Systematic logging and retrospective evaluation of the reasoning chain behind each football operations decision — including rejected options and the criteria used at each fork — to distinguish process quality from outcome quality. A good decision that produces a bad outcome should not be penalized; a bad decision that produces a good outcome should not be rewarded. This is the "decision scientist" role from big tech (Meta/Google) applied to football.
For each major decision (signing, tactical change, lineup): (1) log the options considered, (2) log the criteria and data used, (3) log what was rejected and why, (4) log the expected outcome. Retrospectively evaluate: was the process sound even if the outcome was bad? The compounding effect of consistently good processes produces structural optionality for future decisions.
Without systematic decision process logging, organizations evaluate on outcomes, not process quality. A signing that works out masks a flawed process that will fail next time. A signing that fails despite a sound process gets punished, discouraging the correct approach. The compounding effect of consistently good processes produces structural optionality, but only if the organization evaluates process separately from outcome.

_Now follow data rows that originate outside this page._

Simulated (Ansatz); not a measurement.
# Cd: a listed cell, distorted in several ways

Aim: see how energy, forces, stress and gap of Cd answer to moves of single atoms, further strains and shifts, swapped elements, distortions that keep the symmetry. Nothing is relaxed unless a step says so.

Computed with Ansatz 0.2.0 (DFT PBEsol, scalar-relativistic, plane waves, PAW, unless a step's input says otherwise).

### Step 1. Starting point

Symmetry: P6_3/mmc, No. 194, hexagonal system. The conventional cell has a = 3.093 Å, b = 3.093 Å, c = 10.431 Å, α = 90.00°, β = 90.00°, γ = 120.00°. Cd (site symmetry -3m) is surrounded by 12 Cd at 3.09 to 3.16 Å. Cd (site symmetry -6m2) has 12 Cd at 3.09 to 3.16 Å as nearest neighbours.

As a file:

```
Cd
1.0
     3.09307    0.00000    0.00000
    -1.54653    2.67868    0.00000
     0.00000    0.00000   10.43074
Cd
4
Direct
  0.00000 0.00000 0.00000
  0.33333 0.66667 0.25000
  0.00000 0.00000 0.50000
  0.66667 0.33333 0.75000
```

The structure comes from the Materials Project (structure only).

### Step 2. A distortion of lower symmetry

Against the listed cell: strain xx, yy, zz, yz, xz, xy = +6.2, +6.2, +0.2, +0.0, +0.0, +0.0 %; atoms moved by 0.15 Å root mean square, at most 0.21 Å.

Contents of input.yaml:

When EPV of the best available action is known, comparing it to the EPV of the player's chosen action reveals decision quality independent of execution. A player who consistently chooses actions within 5% of the optimal available action has elite vision — even if their execution sometimes fails. A player who chooses actions 30% below optimal is making poor decisions regardless of their completion rate. This "decision gap" metric is the closest available proxy for football intelligence.